5 Rules for a More Productive CMO-Manager Relationship

CMOs are perennial optimists. Marketing managers are professional realists. How can they bridge the distance?

As a recent Gartner survey confirmed, CMOs are optimists, even in the face of significant setbacks. A CMO’s job is about looking ahead to a successful future and figuring out how the organization will get there. They exist to disrupt the status quo in the firm belief that doing something radically different will result in a quantum leap forward. To achieve their aim, they need to constantly ideate, innovate, and test the boundaries of what’s possible.

Marketing managers, on the other hand, are tasked with keeping marketing operations running smoothly and optimally. They resource, deploy, monitor, and analyze the effectiveness of marketing campaigns and channels to ensure that the organization is seeing the very best ROI for their marketing dollars.

When a “disruptor” meets an “optimizer,” the potential for friction is high. But when these two roles learn to work with each other instead of against each other, it can have a truly transformative result on marketing operations and outcomes.

Take the famous example of Elon Musk and Gwynne Shotwell, his COO. He throws out impractical, impossible ideas and she catches them and translates them into a workable plan. Visionaries and realists may seem like natural adversaries, but in fact, they are better together.

To strengthen the relationship and unlock the true potential of the CMO-manager relationship, follow these five rules for strengthening the engagement and supporting your marketing manager’s success.

1. Pace Yourself

Most CMOs get where they are by having great ideas—a lot of them. And as an executive with a shorter-than-average tenure, they are under greater-than-average pressure to implement those ideas pronto. This is especially true of CMOs who are in their first year with a new organization. CMOs are never hired to maintain the status quo: they are brought on to change things up and demonstrate a measurable impact in as short a period of time as possible.

However, having the vision to know what needs to change and the courage to effect that change are two-thirds of the success equation: the last third is to understand how much change can be absorbed by the marketing function and the wider organization. If you push all that pressure downhill at once, you will most likely overwhelm and alienate your team. Get a sense of how the team operates and what their bandwidth looks like before sharing your action plan.

2. Think Inside the Box

CMOs are there to think outside the box, but that doesn’t mean they can ignore the box. Your people do their work within the limitations of organizational structures, processes, and technologies, and those boundaries need to be understood and respected unless you have the power to rewrite them.

Every time a CMO starts a new role, they bring a history of success and a body of knowledge with them, but those elements are not necessarily “plug and play.” Every role is surrounded by a different context and different limitations related to the industry, market characteristics, organizational politics, technology stack, and more.

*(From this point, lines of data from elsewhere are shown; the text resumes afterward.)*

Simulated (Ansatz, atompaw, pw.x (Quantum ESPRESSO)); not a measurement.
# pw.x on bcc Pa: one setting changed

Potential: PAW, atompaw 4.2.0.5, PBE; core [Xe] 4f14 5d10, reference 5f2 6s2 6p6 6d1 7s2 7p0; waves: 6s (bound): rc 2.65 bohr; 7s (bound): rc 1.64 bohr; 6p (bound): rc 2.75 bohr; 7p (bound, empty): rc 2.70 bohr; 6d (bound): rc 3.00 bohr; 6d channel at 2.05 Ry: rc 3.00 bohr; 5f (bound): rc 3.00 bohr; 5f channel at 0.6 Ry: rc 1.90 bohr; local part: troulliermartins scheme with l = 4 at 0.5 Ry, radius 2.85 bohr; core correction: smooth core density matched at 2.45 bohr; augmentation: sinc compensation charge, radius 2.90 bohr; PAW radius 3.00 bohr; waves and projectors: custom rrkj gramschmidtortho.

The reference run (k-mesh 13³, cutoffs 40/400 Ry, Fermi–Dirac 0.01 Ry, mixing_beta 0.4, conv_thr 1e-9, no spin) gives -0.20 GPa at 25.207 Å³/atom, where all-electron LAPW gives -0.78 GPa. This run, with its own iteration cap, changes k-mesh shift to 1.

When you ignore those realities or make assumptions based on past experience, you risk diminishing your credibility with your team and causing friction by refusing to acknowledge their experience. Be judicious about what you present to your team, especially during those first, critical few months of your tenure, and listen carefully to any push-back. While you may ultimately find ways to bypass those obstacles, it’s important to acknowledge them. Remember that your value lies not in imposing your knowledge, but in presenting the big picture and working with your team to translate organizational strategy into marketing operations.

3. Create “Innovation” Time

At least 80% of the time, marketing managers are focused on alternately keeping the lights on and putting out fires. For some managers, it’s 100% of their time—and then some. When your manager struggles to claw back time for anything other than managing and fire-dousing, they are going to be resistant to requests to find new solutions or work on strategic goals. For a CMO who isn’t paying close attention, it can come across as resistance to change: from the manager’s perspective, it’s a simple act of self-preservation.

The best way to break this adversarial pattern is to free up space in the manager’s calendar. Easier said than done? Sure, but the alternatives are to watch your ambitious plans wither on the vine because your manager stonewalls or because they burn out and quit, forcing you to lose months to rehiring and retraining.

By helping your managers find creative ways to delegate, eliminate, or automate some of the workload, you can give them back a percentage of time to focus on growth projects and smash through the roadblocks.

4. Support Leadership Development

One of the best ways to strengthen the relationship with your marketing manager and help them become more effective in their job is to support their leadership development.

Keep in mind that most marketing managers have risen to their current position not by being great managers, but by being gifted practitioners. A promotion to a managerial role in marketing is often the result of having valuable skills in other areas, such as technology, design, or social media, but those skills don’t translate into managerial excellence. In fact, it can turn them into micro-managers who tend to do the work themselves because it’s easier than learning how to delegate to and empower their team members.

Ensuring your managers have access to management and leadership training can help them shift the work onto their team and free up the bottlenecks that occur when managers spend more time doing than managing.

5. Manage Up as Well as Down

To stay focused and motivated, people need to feel connected to the organizational mission and see that what they do has an impact on organizational goals. That’s why it’s so important for CMOs to manage up by communicating what they are doing and why it’s important to the executive level.

When you achieve cross-functional business alignment and organizational buy-in for your marketing strategy, it enhances morale across your department and benefits the management layer specifically by making it easier for them to free up resources and coordinate with people outside the department where necessary. If your marketing initiatives require support from IT, sales, product, brand, or other departments, make sure you’re laying the groundwork for a smooth collaboration. So much of the manager’s job relies on interdepartmental goodwill: how are you facilitating those connections and supporting their success?

As CMO, you hold the vision for the customer experience. But that vision is only valuable if it can be operationalized by the marketing team. By working more closely with your marketing managers, recognizing their strengths and limitations, and supporting their needs, you can develop a relationship that unlocks their true potential—and yours.